Virgin Atlantic. Virgin Mobile. Virgin Hotels. Virgin Trains. Virgin Active. The Virgin brand is used in many guises, but what about employer brand?
Amy Sawbridge was the Brand Director & Head of Employee Experience at Virgin Group, during her 10 years under the Virgin umbrella she was responsible for defining the global Virgin employer brand, building a collective of Virgin People experts, distilling the ‘essence’ of great Virgin leadership globally, transforming multiple regional, generic employee discount schemes into one strategic global branded platform and more.
Have a listen to the interview below, keep reading for a summary and be sure to subscribe to the Employer Branding Podcast.
What’s your definition of employee experience?
That’s a tough one. There is no one definition, but for me, it is all about the culture and environment that we create for our people at Virgin that is consistent of what the brand stands for, and ensuring that throughout our employee’s journey with us they are thriving.
Employee experience and employer brand are very closely aligned and actually, I get quite frustrated when people look at them in isolation. Understanding what your employer brand is, is essential to delivering and cultivating your employee experience.
What’s the culture at Virgin like?
Because Virgin Group has an interesting structure, one size definitely doesn’t fit all and we have some businesses that are startups and some that are 30 years old, operating in various sectors, but there is absolutely a ‘red thread’, common values and themes that stem throughout all of our different businesses.
We typically have an allergic reaction to formality and anything that is somewhat normal or structured. Some of our values are contradictory. For example, there’s a real sense of family at Virgin Group but there’s also a real sense of restlessness about us and we don’t like to get too comfortable.
How does Richard Branson influence your employer brand?
His influence is clearly evident throughout our culture and throughout the values, even the ways that our leaders lead their teams. They take inspiration from his ethos and philosophy of how to lead.
Why does Virgin need an employer brand with such a strong overall brand?
Often when a brand is very well known, it can actually be a double-edged sword because it means that people have a lot of assumptions about what type of work is being offered at the company. Virgin has presented itself as a very fun place to work and Richard Branson has a very visible public persona that he doesn’t take himself too seriously. But the reality is that we work very hard.
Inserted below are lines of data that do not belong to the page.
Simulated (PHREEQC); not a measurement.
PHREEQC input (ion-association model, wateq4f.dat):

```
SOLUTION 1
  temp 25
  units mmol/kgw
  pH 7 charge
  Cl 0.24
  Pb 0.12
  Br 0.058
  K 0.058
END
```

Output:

So we defined our employer brand to be much more consistent and to be much more proactive in how we present ourselves externally. And to ensure that this is aligned with all of the other brand experiences and representations.
Tell us about your famous employee discount scheme.
Virgin Tribe has been around for quite a while, but about 4 or 5 years ago we realized it wasn’t fit for purpose anymore and it didn’t feel like a brand asset. So we re-imagined it and re-built it and now it’s much more than just employee discounts, but also about engaging our global community of businesses and how we help them connect and communicate with each other, and feel part of something unique that only being part of the Virgin network can offer to you.
What were the hard lessons you learned along the way?
- In a lot of occasions, people didn’t understand employer branding. So we have to continue to help people understand what it means and how to differentiate EVP, employer brand, and employee experience.
- The other thing that’s not necessarily a lesson, but something that is reinforced but it’s that every single person has an impact on your employer brand and we have to understand the role that they play in order to bring your employer brand.
- After we landed on the final version of our people promise, and I spent a lot of time talking to higher level executives, I was very underwhelmed by their response and they didn’t show much excitement but only “yeah that feel’s right”. It might not be the one I wanted but at the end of the day they were on-board, and that’s all I can ask for.
How do you measure your employer brand?
There a number of questions that we ask in our employee surveys that enable us to measure our employer brand such as:
- Are we creating more effective talent pipelines?
- Are we reducing employee turnover?
- Are we getting more positive reputation rating?
So there a number of hard measures that we are tracking, alongside the reporting from our people in terms of how well they feel we are delivering on the promise we make.
What arere your top tips for employer brand managers?
Don’t try to retrofit your employer brand to any of the other values or missions already within the business. Because it’s an opportunity for you to define your people promise and understand what is really going on.
Being aware of the complexity of the brand exosystem that’s in place. Understand how all of these things sit together and making sure you can get a clear and clean articulation of all of that. Otherwise, it will just serve to confuse people even more.
Connect with Amy on LinkedIn.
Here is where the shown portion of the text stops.